The mid cap and the small cap index, which staged some recovery in trade on Thursday, lost big time on Friday. PSU banking stocks were the biggest losers and high beta names from the space took a pounding.
Where are markets headed?
Up until a few weeks ago, nobody predicted the sharp fall in the markets. Since after the Union Budget, the Nifty has lost a cool 700 points or close to 7 per cent. However, some developed markets like the US have now lost close to 10 per cent. It is difficult to say if there would be a recovery in stocks.
Most analysts are suggesting to stick to Sensex and Nifty stocks, as the damage here could be very limited. Much would however depend on the support institutions give to the market, given that Foreign Portfolio Investors would continue to sell.
A fall on the Nifty below the 10,000 mark, could lead to fresh selling pressure.
Rs 2.4 lakh crores wiped out in seconds
Markets were quick to react to rising bond yields with Rs 2.4 lakh crores being wiped out in seconds.

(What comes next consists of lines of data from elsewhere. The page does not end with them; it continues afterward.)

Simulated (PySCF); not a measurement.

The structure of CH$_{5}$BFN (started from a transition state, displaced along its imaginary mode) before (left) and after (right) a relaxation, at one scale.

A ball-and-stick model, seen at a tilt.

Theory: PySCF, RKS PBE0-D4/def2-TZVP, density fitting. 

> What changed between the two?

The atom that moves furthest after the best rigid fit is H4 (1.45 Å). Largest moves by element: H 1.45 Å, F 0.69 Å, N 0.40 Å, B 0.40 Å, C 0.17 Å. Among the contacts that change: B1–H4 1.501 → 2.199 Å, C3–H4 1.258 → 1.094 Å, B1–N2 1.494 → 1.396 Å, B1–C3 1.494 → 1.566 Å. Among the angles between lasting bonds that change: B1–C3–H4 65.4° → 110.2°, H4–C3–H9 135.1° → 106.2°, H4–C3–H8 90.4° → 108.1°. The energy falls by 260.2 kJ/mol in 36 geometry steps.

Many market observers believe investors have now woken up to the complacency that was set in, with markets scaling daily highs in January.
They believe that if bond yields in the US continue to strengthen past the three per cent mark, there could be a storm brewing for the global markets. Hence, their belief is that every rally in the markets should be sold into. Indian markets continue to be expensive in most parameters and hence a further downside cannot be ruled out.